Pack your bags and head for the city by the bay — beautiful San Francisco. San Fran­cisco was founded in 1776 by Spanish colonists, and has been home to a wide variety of people, from gold miners to grand Victorians, counterculture hippies to tech innovators. San Fran­cis­co encompasses more than 200 years of architecture, culture, and history, with something for everyone. San Francisco has an abundance of green space to be enjoyed. Golden Gate Park offers more than one thousand acres of land with free entry, and several inexpensive ticketed attractions including the de Young Mu­seum, the Japanese Tea Garden, and the San Fran­cisco Botanical Garden. Along San Francisco Bay, the Presidio is a former mi­litary installation offering miles of walking trails and scenic views from the base of the Golden Gate Bridge. Enjoy the finest of the West Coast’s Greco-Roman archi­tecture while strolling around the Palace of Fine Arts. Built in 1915 for the Panama-Pacific Exhibi­tion, the rotunda and its extended colonnade is the perfect place to take pictures, enjoy music, or watch the birds. Or, visit vibrant Mission Dolores Park to see the city skyline before chec­king out the surrounding neighborhoods’ historic ven­ues: Mission Dolores Basi­lica is an eighteenth-century church and the oldest surviving structure in the city; the Castro Theater is home to the only remaining leatherette ceiling in the United States and runs mo­vies nightly; and the Haight-Ashbury district is widely regarded as the birthplace of psychedelic hippie culture and the Summer of Love of 1967.

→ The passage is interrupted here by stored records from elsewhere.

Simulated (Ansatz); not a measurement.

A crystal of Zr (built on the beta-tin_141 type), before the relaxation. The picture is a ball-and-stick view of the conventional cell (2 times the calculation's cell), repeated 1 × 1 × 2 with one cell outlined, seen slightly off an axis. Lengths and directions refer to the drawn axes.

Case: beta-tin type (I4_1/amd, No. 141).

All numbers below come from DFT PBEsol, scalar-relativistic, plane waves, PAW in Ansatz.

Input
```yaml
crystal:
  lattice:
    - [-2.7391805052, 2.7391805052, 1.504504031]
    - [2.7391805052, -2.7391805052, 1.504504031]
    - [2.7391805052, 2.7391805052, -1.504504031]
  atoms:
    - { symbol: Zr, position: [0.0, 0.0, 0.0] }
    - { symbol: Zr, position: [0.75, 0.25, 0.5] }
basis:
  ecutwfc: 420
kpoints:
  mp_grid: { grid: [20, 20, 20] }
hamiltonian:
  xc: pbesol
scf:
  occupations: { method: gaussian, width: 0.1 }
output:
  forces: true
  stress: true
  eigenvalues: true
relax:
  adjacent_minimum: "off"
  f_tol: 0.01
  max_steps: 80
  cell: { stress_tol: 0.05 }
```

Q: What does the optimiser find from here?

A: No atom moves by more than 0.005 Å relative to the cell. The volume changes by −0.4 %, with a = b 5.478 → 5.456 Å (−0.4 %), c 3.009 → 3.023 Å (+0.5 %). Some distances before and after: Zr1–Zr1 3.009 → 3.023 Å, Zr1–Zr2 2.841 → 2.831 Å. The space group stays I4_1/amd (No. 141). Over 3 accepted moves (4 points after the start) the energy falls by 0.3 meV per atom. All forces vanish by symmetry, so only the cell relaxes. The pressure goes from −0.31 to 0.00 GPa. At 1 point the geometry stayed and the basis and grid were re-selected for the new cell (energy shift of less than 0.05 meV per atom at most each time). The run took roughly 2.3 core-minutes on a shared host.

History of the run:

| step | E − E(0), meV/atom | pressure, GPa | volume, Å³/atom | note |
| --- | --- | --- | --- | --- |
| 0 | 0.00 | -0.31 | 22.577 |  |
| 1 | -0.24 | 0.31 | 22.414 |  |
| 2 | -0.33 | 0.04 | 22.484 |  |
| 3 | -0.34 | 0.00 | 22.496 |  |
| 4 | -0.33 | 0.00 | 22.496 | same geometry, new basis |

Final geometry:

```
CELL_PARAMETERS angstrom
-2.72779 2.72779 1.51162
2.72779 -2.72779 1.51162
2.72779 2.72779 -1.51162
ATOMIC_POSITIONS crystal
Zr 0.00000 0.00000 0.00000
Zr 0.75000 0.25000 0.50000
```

Of course, you can’t miss out on several of the city’s most iconic and well-loved destinations. Enjoy sweeping views and watch the fog roll in from the top of blustery Twin Peaks, the second highest summit in the city. Drive up and down the steep streets of Pacific Heights and surrounding neighborhoods and enjoy the modern architecture of the multi-million dollar man­sions, as well as the century-old Victorian houses — you may recognize the “Painted Ladies” on Stein­er Street from the opening credits of Full House. Visit the Russian Hill neighborhood’s “crookedest street in the world”: Lombard Street. The eight hairpin switchbacks are surrounded by beautifully manicured gardens, and visitors can ei­ther walk along the street via two stairways, or drive from top to bottom. If you’re not so keen to test your luck (and your brakes) on San Francisco’s steepest hills, hop on a cable car and experience one of the most famous American transportation systems. Star­­ted in the 1870s, it is the only remaining manually operated cable car system in the world. To learn more about the history of the cars and see older models, visit the free Cable Car Mu­seum in the Nob Hill neighborhood.

If you’re feeling hungry at the end of the day, head down to Fisherman’s Wharf. There are a number of res­taurants and snack spots: test out California staple In-N-Out Burger, or grab an iconic sourdough from Bou­din Bakery (San Francisco’s unique weather is critical to this bread’s slightly sour flavor and dense texture). Take your provisions and walk along the shoreline Embarcadero; follow the sounds of barking to Pier 39 and meet some of the city’s most famous residents: a pack of sea lions sunning on the docks!

For some of the best views of the Golden Gate Bridge, take a short drive across the bay to the Marin Head­lands in Sausalito. The hilly, winding roads of this national recreation area are perfect for viewing the bridge up close. Head down to the shoreline to dip your toes in the chilly Pacific at Black Sands Beach, or trek out to Point Bonita lighthouse, one of the oldest on the West Coast, to watch the fog roll across the bay — you might even catch some seals resting on the rocks below.

Just an hour’s drive north of the city lies tranquil Muir Woods National Monu­ment, a grove of giant redwoods at the base of Mount Tamal­pais. Parking is by reservation only, so be sure to go online in advance. Red­woods are the tallest trees in the world and only found on the Pacific coast; not to be confused with the giant sequoias. Established in 1908, the 554 acre protected area is named for famed naturalist John Muir, one of the west’s pioneering ex­plorers and a strong advocate for preservation. In 1945, members of the Uni­ted Nations Conference on International Organization joined together in Muir Woods’ peaceful Cathedral Grove to honor the recently deceased Franklin Delano Roosevelt, the “chief architect of the United Nations, and apostle of lasting peace for all mankind.” Appre­ciate the quiet presence of the everlasting trees and reflect on the enduring natural wonders John Muir fought so hard to protect for future generations.